When people want other people to work full-time for less money than it takes to rent a lousy little apartment (and the current American minimum wage makes renting such an apartment unaffordable for millions of working people) that exhausts my patience.

I become less civil when politicians like Georgia's Karen Handel get elected even after saying: "I don't support a livable wage." I gag when right wingers urge unity even as Trump invites people to the Oval Office who said Hillary Clinton should be shot, or called President Obama "sub-human."

My anger rises when I recall Trump encouraging people at his rallies to "beat the crap" out of anyone who attracted his imperial scorn, or when he hinted darkly at "Second Amendment remedies" for judges who ruled in ways he didn't like.

And I don't remember hypocrites like LaMalfa worrying about civility throughout the eight years of unrelenting racist hatred expressed toward Obama by Trump's birthism, or by an uncivil Republican colleague shouting "you lie" at the elected POTUS from the floor of the House during a presidential State of the Union address.

But this isn't just about Republican hypocrisy. If you helped elect a guy who lies to us daily (as he does), if the party you support attempts to transfer ever more wealth to people who already own most everything (as it does), if you are unconcerned about interference in our elections (as Putin and the Russians clearly did), and if you share Trump's continued assaults on the media and other foundational elements of our system of government (as he so consistently does), then you're running down this country, and when you're running down my country, to quote an old country music classic, you're getting' on the fightin' side of me.

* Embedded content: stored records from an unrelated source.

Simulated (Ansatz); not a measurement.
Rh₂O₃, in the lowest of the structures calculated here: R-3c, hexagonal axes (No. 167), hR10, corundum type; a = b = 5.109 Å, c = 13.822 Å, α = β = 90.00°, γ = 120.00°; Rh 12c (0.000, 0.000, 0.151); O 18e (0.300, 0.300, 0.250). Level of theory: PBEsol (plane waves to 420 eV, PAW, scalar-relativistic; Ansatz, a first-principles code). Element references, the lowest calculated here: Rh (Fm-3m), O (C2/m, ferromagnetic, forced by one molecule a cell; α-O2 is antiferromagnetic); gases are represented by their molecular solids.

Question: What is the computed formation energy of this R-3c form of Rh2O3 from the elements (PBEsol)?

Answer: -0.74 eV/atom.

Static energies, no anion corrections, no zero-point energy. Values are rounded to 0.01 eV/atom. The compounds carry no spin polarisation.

And I'm sorry, friend, but I don't take kindly to that, nor to the minions of the right wing who now want to offer lessons on civility. If you're comfortable with white supremacists, cool with Wall Streeters in charge of tax policy, climate change deniers deciding on energy policies, billionaire religious fundamentalists deciding on school policies, and an exclusive cabal of rich white males determining health care policy for millions of women, children, elderly people and working poor who had no say about it, you're not doing a damn thing to make America great again, and I can't be civil as I witness the mean spiritedness and the harm you're aiding and abetting.

It's an odd quirk of human nature, but people generally forego a polite response when they're being mugged, robbed, beaten, and deceived. When privileged and well-cushioned crooks and cons like LaMalfa and Trump preach civility, they should not be surprised when the victims don't swallow their hypocritical sermons and say "thank you, sir, may I have another."